Mrs. Cautley, who published under the name of L.R. Cautley was born July 19th, 1854 in Richmond, Henrico, Virginia. Her maiden name is Lucy Randolph Daniel.
It is unclear when she married her husband Richard K. Cautley. But it would be sometime after 1880 census which reordered her as single and living in Virginia still, she was 26 at the time. It is likely that after she married her husband that she moved to Baltimore with him.
Cautley shared a ton of short stories and poems within the Club. However, few of her works were ever published. What I could find was an essay on Rudyard Kipling’s works and a poem titled “Betrayal” that appeared in Harper’s Monthly. The poem used personification to convey emotions in a unique and engaging way. My favorite lines from the poem were,
“And all the little world around her smiled,
By memories of their own fair youth beguiled.”

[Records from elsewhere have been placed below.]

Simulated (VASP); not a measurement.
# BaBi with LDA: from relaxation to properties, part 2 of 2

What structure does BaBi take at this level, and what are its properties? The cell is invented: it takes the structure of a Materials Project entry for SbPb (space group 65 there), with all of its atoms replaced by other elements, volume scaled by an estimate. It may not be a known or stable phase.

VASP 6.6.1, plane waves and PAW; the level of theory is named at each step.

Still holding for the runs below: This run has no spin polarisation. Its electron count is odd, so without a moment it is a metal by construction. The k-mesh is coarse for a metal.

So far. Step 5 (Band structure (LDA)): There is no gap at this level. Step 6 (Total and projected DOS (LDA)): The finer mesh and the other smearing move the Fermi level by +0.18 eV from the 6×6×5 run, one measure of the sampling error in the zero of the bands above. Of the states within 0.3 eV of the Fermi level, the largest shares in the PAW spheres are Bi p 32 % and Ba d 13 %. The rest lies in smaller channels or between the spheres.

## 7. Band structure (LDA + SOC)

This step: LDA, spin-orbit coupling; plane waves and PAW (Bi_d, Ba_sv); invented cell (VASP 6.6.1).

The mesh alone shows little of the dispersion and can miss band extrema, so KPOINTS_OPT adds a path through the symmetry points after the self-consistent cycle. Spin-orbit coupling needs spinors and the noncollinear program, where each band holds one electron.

After her husband, Richard K. Cautley died, she relocated to New York on 0ctober 19th, 1923 to be with her oldest son who worked at Cornell University as an engineering instructor. She was 69 when she first arrived. She had two other sons. In 1911 and 1912 her and two sons were listed as students during the summer sessions at Cornell for those years.
Cautley strongly identifies as a Southern woman. This is evident because she was an officer for at least 6 years (known) for the New York division of the United Daughters of Confederacy.
She was highly educated and mentioned in one of her letters to the editor of the New York Times that she studied in Northern Italy at one point in her life.